5 Tips For Property Investors Before Applying or Renewing A Loan

Investment loan

If you’re looking to buy an investment property or you have a property investment loan expiring soon, then you will want to read on.

At the moment lenders are mainly focusing on your serviceability rather than your equity position. Here are 5 tips before applying for a loan.

1. Check your credit history. It’s free to check once a year and it will show your monthly repayment history. If there are any issues with your history then you will need to explain on your application the reason for late/overdue payments. It’s better to address any issues upfront than to have a lender refuse your application without any explanation.

2. Don’t apply for too many other types of personal loans in the 12 months prior to applying for an investment loan. All loans will be taken into account with your application and your serviceability will be affected, so it’s better to hold off on those personal loans until after your loan has settled.

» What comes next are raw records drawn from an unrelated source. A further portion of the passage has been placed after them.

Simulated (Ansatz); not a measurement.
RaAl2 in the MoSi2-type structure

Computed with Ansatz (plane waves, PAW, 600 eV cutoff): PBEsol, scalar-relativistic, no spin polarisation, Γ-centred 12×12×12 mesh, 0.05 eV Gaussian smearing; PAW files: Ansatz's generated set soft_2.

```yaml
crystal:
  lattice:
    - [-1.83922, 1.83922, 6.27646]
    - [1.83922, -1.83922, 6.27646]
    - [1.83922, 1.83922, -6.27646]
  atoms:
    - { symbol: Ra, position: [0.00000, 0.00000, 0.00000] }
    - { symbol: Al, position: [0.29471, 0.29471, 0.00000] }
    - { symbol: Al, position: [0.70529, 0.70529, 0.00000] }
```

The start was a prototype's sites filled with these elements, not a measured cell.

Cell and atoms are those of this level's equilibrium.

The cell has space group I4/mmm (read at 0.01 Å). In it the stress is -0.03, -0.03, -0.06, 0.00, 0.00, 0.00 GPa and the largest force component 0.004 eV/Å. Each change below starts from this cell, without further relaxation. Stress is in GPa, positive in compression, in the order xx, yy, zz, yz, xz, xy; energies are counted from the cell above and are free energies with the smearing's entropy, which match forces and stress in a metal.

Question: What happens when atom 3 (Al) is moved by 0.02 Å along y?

3. Review your current expenses. You will be required to provide copies of all your bank accounts and credit cards statements for at least the last 3 months prior to your application. The lender will be assessing your expenses and also your ability to save. Therefore you should be reviewing all your expenses 6 to 12 months prior to applying for a loan and reducing or eliminating any unnecessary expenses. You should also have a separate saving account and be mindful of what you label each transfer between accounts.

4. Lower your credit card limits. It doesn’t matter whether you pay off the full balance of your credit card at the end of the month, your application will be reviewed on servicing the full amount of the credit card limit you have. Potentially the lender could be factoring in that your servicing ability is reduced by about $150 per month for every $5,000 of credit card limit.

5. If you’re self employed then you will be required to provide at least 2 years of company financials and personal tax returns. The lender will be looking at how your business has performed over the last 2 years and that you know what you’re doing.